The move would grow the proportion of its total portfolio invested in emerging markets from 3.6 per cent to six per cent

Nest has unveiled plans to ramp up its investment in energy efficiency upgrades, renewables, and green buildings in a bid to slash the carbon footprint of its portfolio and take advantage of "exciting" growth areas in emerging markets, it announced yesterday on 15 December.

Kicking off the latest stage of its 2050 net-zero strategy, Nest said it planned to almost double its investment in emerging market equities from around £480m to an estimated £930m by February next year, while reducing investments in fossil fuels and carbon-intensive firms.

The move would grow the proportion of its total portfolio invested in emerging markets from 3.6 per cent to six per cent, it said, noting that such markets were set to continue outpacing growth in developed markets "driven by younger populations and a rising middle class".

The move will also take Nest's investments in dedicated "climate-aware" strategies to almost £8bn from February 2021, which would represent over half (51%) of the pension scheme's overall portfolio, up from around 45% at present.

Nest head of responsible investment Diandra Soobiah argued increasing investments in developing and green markets would help keep the pension scheme ahead of growing demand for sustainable investments and reduce climate risk across its portfolio.

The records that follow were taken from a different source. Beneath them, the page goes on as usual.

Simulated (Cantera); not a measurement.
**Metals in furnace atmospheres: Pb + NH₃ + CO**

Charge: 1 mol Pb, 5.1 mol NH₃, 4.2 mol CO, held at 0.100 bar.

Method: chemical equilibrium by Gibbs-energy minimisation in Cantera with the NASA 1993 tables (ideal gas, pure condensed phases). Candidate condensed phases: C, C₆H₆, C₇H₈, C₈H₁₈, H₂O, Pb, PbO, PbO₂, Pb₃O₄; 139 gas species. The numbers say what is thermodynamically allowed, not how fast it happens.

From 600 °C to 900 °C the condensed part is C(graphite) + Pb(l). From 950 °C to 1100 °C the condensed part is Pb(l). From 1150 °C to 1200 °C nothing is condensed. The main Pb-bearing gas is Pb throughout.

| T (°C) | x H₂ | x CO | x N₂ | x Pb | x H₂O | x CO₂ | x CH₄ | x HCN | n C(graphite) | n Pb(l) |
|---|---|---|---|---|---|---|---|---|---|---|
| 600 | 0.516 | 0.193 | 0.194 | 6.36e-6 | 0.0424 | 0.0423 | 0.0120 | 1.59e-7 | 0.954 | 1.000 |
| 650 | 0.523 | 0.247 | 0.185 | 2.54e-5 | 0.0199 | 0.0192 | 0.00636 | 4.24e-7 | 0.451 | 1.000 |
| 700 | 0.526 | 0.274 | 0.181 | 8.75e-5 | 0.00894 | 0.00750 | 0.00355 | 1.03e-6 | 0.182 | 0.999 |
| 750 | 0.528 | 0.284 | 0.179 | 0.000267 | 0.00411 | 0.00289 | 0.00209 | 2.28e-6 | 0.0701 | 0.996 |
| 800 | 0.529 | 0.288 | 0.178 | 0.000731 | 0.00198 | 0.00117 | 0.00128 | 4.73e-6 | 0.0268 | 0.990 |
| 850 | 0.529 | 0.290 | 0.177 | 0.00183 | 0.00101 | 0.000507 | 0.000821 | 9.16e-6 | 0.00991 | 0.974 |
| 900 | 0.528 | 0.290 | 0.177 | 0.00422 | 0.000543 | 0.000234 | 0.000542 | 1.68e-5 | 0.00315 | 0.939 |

Over the next 10 to 20 years countries like China and India are expected to see huge increases in urbanisation, she explained. Many emerging economies are also thinking hard about how to harness green technology to fuel their growth and leapfrog the dirtier industrialisation trends of the past. This presents opportunities for investors.

Soobiah said it was therefore "crucial" for investors to be active stewards for companies in emerging markets.

We'll encourage companies to prepare for the low carbon transition to ensure they remain attractive investments for our members, she said.